The chief executive of Transocean Ltd., owner of the rig destroyed after BP Plc’s Macondo well blew out in 2010, testified on Tuesday that his workers made mistakes that day, but were not responsible for overall safety at the site.

Steven Newman, who had been CEO for less than two months when the blowout occurred, was emotional at times as he spoke of the company’s responsibilities prior to the accident that killed 11 people and caused the worst U.S. offshore oil spill.

“We acknowledge that we should have done more,” he said under questioning by a lawyer for Transocean, in the fourth week of a civil trial to determine blame for the spill.

Newman’s voice shook as he spoke of the April 20, 1010 disaster on the Deepwater Horizon rig, but he denied that Transocean cut corners when it came to safety procedures.

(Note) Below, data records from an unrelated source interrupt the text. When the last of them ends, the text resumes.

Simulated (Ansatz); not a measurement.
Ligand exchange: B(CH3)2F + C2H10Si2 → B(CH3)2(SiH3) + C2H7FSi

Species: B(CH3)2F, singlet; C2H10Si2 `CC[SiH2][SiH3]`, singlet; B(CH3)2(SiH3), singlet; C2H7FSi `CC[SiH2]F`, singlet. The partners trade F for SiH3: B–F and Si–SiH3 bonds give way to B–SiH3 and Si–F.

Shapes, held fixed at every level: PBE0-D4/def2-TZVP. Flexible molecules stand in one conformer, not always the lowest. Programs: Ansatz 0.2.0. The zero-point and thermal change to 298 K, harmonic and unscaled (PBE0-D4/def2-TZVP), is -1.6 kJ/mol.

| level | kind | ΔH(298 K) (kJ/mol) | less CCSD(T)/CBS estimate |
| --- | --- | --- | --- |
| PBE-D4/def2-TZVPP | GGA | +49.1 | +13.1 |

The Justice Department, the U.S. Gulf states affected and other plaintiffs are suing BP, Transocean and other companies for economic and environmental damages related to the spill. BP accepts its role in the accident, but believes Transocean and well-cementing provider Halliburton Co share the blame.

Newman said Transocean was in charge of safely performing its own operations on the rig, but that overall responsibility for safety at the well site rested solely with BP.

In the same New Orleans federal court two weeks ago before U.S. District Judge Carl Barbier, a Transocean worker who was on the Deepwater Horizon during the blowout acknowledged there was a misinterpretation of trouble signs beforehand.

Big Kick

Newman discussed how Transocean responds to potentially dangerous situations such as a “kick,” which results when unexpected pressure forces fluids upward through the well. Company policy states a well should be shut in if a kick pushes as much as 20 barrels of hydrocarbons through the drill hole.

The kick size may be a key point in finger-pointing between Transocean and BP. In testimony on Monday, well control expert Calvin Barnwell, who reviewed the incident for Transocean, said about 39 barrels of fluid pushed up through the Macondo well in the early afternoon on the day of the explosion.

Asked by a BP lawyer if he agreed BP was “entitled to rely on Transocean” to shut in the well after the 39-barrel kick, Barnwell answered yes.

Transocean has pleaded guilty to federal charges connected with Clean Water Act violations and agreed to pay $1.4 billion in criminal and civil fines and penalties.

As for the civil case before Barbier, the companies must show any mistakes do not meet the legal definition of gross negligence required for the highest amount of damages. BP has already spent or committed $37 billion on cleanup, restoration, payouts, settlements and fines.

Barbier scheduled a hearing for April 5 to consider BP‘s objections to some of the “fictitious” and “absurd” oil spill compensation claims addressed through a claims facility set up last year.

On top of that, liabilities could stretch into the tens of billions of dollars if Barbier determines BP or other defendants were grossly negligent.

Establishing management responsibility could be important in proving gross negligence. Robert Cunningham, a lawyer for the plaintiffs, finished grilling of Newman by asking: “So you have identified no management failures that caused or contributed to the blowout?”

“No,” Newman said.

The court case is In re: Oil Spill by the Oil Rig “Deepwater Horizon” in the Gulf of Mexico, on April 20, 2010, No. 10-md-02179, in the U.S. District Court, Eastern District of Louisiana.